While we’re each given the same 1,440 minutes every day, there are some super simple hacks to genuinely maximise them. Read on for five ways to get the most out of your day.


While the temptation to hit the snooze button once, twice or even ten times is real for us all, waking up on time or better still early does a great job at setting you up for the day ahead. You will be rewarded with an extra hour or two so you can do the activities you often struggle to find time for – like exercise or a load of washing. It won’t be easy getting out of bed right away, and yes, you may hit a proverbial “wall” in the early-arvo, but the struggle is worth the reward. To rise early and achieve something before so many have even woken up is huge incentive and the most straightforward way to add time to your day. And if you play your cards right, you may even find some time for a cheeky arvo nap.


There are some days it feels like your list of things to do is endless. You’d like to fit in some exercise, but you have a full day of Uni from 9am, you need to study during your breaks and then meet a mate for an early dinner at 6pm. Oh, and you also need visit the Apple Genius Bar to get your cracked phone screen fixed. To manage this full plate, it is essential you prioritise to make the best use of your time. Arrange your to-dos in order of most to least important and go from there. What is non-negotiable? What can wait until tomorrow or next weekend? You shouldn’t skip your tutes or neglect study but maybe you can make an online Genius Bar appointment for next week during your study break? Perhaps you can check whether your friend is available for breaky tomorrow instead of dinner tonight, and you can finish the day with a group fitness class on campus?


Many people think productivity is concentrating for uninterrupted hours at a time (often in front of a computer screen) and starving yourself of a break. How productive could it be to step away from your desk and go for a 10-minute walk around the block? Believe it or not, very! According to a 2019 Australian Financial Review article on productivity, “brief periods of distraction have been shown to improve decision-making and creativity.”i Planned time outs are designed to reenergise you – get your blood flowing and boost your brain function. They give you an opportunity to recharge and stay motivated, and ensure you maximise the time spent at your desk or on a task. Breaks are also a good time to practice mindfulness or read a chapter of your book.

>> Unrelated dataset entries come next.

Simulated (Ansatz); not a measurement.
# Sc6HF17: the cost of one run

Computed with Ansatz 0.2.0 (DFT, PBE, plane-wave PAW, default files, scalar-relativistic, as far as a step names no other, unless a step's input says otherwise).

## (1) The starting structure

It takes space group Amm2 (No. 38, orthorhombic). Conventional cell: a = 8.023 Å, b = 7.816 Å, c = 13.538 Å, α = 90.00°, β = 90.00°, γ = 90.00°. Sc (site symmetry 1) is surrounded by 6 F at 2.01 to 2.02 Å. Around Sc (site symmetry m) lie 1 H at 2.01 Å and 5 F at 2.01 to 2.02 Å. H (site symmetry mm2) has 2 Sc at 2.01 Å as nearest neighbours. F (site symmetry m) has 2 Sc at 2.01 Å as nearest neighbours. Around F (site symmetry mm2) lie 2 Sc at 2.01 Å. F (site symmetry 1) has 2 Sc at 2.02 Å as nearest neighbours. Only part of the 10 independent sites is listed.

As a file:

Put simply: exercise releases endorphins (which make you happy), improves energy levels and promotes better sleep. Allocating time to exercise improves not only the quality of your day but also represents an activity that with it comes a strong sense of achievement. Exercise in the morning, or any time of the day for that matter – whether it be going for a run, playing sport or hitting the gym – sets you up for a day of productivity and positivity.


Take time to reset. As important as it is to attack your to-do list and carry a sense of accomplishment for a workout, chore or job well done, it is equally as important to switch off. Learning to relax and unwind by reading, playing a board game or enjoying a routine cup of tea before bed gives your body and mind a chance to calm down, reducing stress and fatigue.

So, there you have it… five tips to get the most out of your day, although truth be told, none of us are ever going to fit in everything, all the time – so the best advice? Don’t be so hard on yourself. Enjoy your days the best that you can and where possible, maximise them through earlier starts, setting priorities, taking meaningful breaks, working out and finally, switching off.